I'm frequently sshing into a server, switching to a specific directory and running svn-update

I'm thinking that there's probably a very easy way to automate this, so I can simple specific a subdirectory when I run the script and it'll login via SSH, cd to the right directory and run svn-update.

Is this a job for capistrano or could a simple bash script do the job?

+2  A: 

Perhaps you should ask yourself why you are performing this action?

Could a build server such as CruiseControl or Hudson solve the more general case (of knowing when a svn commit has been performed)?

If you need monitoring on a specific svn server, and you have administration access to it, you can enable a post-commit hook to the server, for instance to send you an email on every commit (or only on some specific types of commits).
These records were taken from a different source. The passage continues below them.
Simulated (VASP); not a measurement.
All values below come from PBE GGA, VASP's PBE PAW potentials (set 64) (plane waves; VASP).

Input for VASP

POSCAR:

It would help, if you could clarify the usecase of your situation.

Steen
A: 

simple bash script will do it, add the svn update command to your /etc/profile file.

See here for bash login script processing.

If you want to run it from a different box (ie not log in) just remember than ssh will not exit if there is a running process, so you may want to run the update in the background, with all out redirected to /dev/null.

gbjbaanb
+3  A: 

Sounds like a job for cron. Execute crontab, and add an entry like so:

#min hour date month day command
 0   *    *    *     *   ssh user@host '(cd path/to/working/copy; svn update)' 

You may need to set up ssh passwordless authentication with ssh-agent so that it won't prompt.

EDIT (per comments below):

Assuming you have sufficient privileges to do so, run

ssh user@host crontab -e

Then add an entry like so:

#min hour date month day command
 0   *    *    *     *   (cd path/to/working/copy; svn update)

You can ignore the part above the edit, unless your server doesn't allow you to use cron.

Michael Aaron Safyan
Why not have the cron-job run on the target machine?
innaM
That's a very good question... I was in a similar situation where I had sufficient privileges on the server to run "svn update", but insufficient privileges to create my own cron jobs, and simply assumed that Tom was in a similar sitution. However, now that you bring it up, that is a silly assumption to make... it would definitely be better to run the cron job on the server computer.